Mr Rehman asked, with reference to the talk about President Donald Trump’s offer to mediate between Indian and Pakistan, whether Trump had commented on Article 370. “Has Mr Trump taken a position on what India has been doing? He would only tell you baba jo ho gaya woh theek ho gaya.” It’s not a matter which would be resolved emotionally. Let’s not give juvenile responses, he argued.
Two-day conference on Kashmir concludes
Mr Rehman said our options from day one were limited. Our option was “let there be an upheaval and the world will come and intervene”. We should read the lines carefully. “Are our hands clean? We have created a problem for ourselves that no country takes us seriously.”
Quoting Riaz Khokhar’s speech on the first day of the moot, he stressed that we needed to strengthen ourselves internally. “Let’s talk to the people of Pakistan.”

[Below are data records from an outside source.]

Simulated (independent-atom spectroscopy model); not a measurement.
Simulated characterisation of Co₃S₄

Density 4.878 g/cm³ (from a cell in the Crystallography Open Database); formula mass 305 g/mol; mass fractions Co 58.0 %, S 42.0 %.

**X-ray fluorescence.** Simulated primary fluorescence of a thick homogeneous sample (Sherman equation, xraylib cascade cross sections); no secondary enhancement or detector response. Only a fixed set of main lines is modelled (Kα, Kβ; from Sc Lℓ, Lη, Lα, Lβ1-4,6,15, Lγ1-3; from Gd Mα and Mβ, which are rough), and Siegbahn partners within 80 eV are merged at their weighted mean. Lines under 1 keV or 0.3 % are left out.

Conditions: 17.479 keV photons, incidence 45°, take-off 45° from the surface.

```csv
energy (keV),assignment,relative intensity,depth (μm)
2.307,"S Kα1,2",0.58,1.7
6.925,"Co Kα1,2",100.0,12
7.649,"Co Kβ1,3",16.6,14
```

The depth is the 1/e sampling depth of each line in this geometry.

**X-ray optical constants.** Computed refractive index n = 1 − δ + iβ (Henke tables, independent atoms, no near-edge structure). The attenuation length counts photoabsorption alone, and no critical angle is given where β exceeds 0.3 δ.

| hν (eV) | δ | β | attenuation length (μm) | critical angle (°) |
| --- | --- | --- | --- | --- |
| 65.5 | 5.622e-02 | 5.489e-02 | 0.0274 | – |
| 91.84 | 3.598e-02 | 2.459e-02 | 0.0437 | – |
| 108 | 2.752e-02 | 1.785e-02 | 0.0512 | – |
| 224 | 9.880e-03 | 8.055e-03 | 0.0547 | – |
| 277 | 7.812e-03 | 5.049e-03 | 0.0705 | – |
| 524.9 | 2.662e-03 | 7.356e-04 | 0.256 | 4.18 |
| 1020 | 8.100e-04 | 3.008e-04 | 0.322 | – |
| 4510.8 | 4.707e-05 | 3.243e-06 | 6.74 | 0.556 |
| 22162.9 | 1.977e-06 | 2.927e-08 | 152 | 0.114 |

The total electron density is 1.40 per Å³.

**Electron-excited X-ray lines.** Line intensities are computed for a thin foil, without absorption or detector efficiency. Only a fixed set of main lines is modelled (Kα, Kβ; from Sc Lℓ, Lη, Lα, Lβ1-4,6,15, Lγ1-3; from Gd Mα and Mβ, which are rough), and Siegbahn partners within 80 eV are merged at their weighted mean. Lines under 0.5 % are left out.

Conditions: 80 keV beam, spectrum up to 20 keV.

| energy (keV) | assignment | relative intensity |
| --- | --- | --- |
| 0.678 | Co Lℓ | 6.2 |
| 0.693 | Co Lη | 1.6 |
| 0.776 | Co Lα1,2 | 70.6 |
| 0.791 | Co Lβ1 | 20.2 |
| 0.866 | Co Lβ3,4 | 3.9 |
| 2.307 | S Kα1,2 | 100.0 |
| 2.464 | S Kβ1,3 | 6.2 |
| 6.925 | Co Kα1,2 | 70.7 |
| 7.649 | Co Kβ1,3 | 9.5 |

Mr Rehman said great injustices were being done in Kashmir. “This is the cruellest, most brutal treatment that the people of Srinagar are being subjected to. How can anyone justify it? We must not be angry about it. We must be talking [about it] and talk to those who are not with us. Whatever we say we should be serious about it. It’s not a joke. Regardless of all of that, and whatever Modi will do, the people of Kashmir will fight on.”
Legal perspective
Earlier, Ahmer Bilal Soofi, founder of the Research Society of International Law, Islamabad, gave a speech on the legal perspective of the Kashmir issue.
He said in Pakistan we ignored research and the legal aspect of the challenges that the country was faced with. With respect to the Kashmir crisis, he pointed out that India through a legal document got something that it couldn’t get through military wars. In today’s jargon it’s called ‘lawfare’ [as in warfare], that is, to use international law in such a way that you achieve strategic targets that you otherwise wouldn’t. If you saw that Aug 5 document, it seemed [to Mr Soofi] that there was a team of 20 to 25 lawyers that worked on it for six months to a year, which was why they were able to rewire a very complex tapestry of the Indian constitution. It’s a controversial but plausible document. Whereas no legal team from our side worked like that.
Mr Soofi said there’s so much documentation on Kashmir that there had been regular moving of goalposts. The 1950s documentation tells us something else; the 1970s something else; there were international accords and official positions on them etc. The preparation in Pakistan on the Kashmir case left much to be desired. It’s unfortunate because it’s a case that the people of Pakistan had an emotional attachment to. We could give our lives for it but won’t do research (hum se jaan le lo, research na kerwao).
Mr Soofi suggested to the PIIA that it should gather some bright young lawyers at the institute supervised by him [Soofi], and ask them to use the archives from the PIIA library –– the material based on which a lawyer matured his analysis. “Let some intellectual contribution on Kashmir be generated from the city of Karachi,” he said.
Dr Rabia Akhtar, who is a member of Prime Minister’s advisory council on foreign affairs, gave a presentation on the ‘Post-Aug 5 Kashmir: political and strategic consequences’ and Altaf Hussain Wani, chairman of the Kashmir Institute of International Relations, Islamabad, spoke on the ‘Human rights violations in Kashmir’.